In recent years there has been renewed interest in the use of Field Programmable Gate Arrays (FPGA) for High Performance Computing (HPC). In this paper we explore the techniques required by traditional HPC programmers in porting HPC applications to FPGAs, using as an example the LFRic weather and climate model. We report on the first steps in porting LFRic to the FPGAs of the EuroExa architecture. We have used Vivado High Level Synthesis to implement a matrix-vector kernel from the LFRic code on a Xilinx UltraScale+ development board containing an XCZU9EG Multi-Processor System-on-a-Chip. We describe the porting of the code, discuss the optimization decisions and report performance of 5.34 Gflop/s with double precision and 5.58 Gflop/s with single precision.
We discuss sources of inefficiencies, comparisons with peak performance, comparisons with CPU and GPU performance (taking into account power and price), comparisons with published techniques, and with published performance, and we conclude with some comments on the prospects for future progress with FPGA acceleration of the weather forecast model.

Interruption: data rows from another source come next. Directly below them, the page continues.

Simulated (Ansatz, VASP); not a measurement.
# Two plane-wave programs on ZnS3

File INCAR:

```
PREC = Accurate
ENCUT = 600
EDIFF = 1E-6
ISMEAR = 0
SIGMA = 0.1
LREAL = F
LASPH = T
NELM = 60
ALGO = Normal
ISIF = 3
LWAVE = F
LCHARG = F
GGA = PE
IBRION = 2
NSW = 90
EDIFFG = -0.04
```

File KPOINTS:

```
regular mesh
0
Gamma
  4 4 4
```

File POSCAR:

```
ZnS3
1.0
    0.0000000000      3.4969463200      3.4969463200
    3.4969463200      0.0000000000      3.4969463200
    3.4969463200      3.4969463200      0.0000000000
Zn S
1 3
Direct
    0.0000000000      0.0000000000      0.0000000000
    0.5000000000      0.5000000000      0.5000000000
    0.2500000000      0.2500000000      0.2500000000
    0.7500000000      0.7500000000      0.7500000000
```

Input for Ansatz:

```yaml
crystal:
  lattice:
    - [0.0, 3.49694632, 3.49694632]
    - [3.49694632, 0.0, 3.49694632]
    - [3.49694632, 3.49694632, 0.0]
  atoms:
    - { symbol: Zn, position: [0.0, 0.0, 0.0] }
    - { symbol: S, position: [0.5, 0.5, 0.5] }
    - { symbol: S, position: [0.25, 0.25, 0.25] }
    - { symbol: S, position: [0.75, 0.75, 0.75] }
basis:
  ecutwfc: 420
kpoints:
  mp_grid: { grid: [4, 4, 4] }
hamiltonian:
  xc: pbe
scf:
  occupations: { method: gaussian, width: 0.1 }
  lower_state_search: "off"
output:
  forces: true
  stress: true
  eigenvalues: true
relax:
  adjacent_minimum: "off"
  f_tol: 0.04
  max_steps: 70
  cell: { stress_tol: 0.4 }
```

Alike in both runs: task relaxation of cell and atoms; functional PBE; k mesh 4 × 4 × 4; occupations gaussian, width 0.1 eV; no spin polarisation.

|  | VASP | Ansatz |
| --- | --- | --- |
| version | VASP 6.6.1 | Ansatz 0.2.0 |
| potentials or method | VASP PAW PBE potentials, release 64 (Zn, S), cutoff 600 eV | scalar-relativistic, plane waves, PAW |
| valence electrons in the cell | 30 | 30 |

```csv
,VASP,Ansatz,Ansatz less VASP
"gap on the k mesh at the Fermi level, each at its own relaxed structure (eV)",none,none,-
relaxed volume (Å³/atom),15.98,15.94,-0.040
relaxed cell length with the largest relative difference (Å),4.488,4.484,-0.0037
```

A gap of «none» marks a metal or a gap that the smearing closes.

The realization of practical Exascale-class high-performance computing systems requires significant improvements in the energy efficiency of such systems and their components. This has generated interest in computer architectures which utilize accelerators alongside traditional CPUs. FPGAs offer huge potential as an accelerator which can deliver performance for scientific applications at high levels of energy efficiency. The EuroExa project is developing and building a high-performance architecture based upon ARM CPUs with FPGA acceleration targeting Exascale-class performance within a realistic power budget.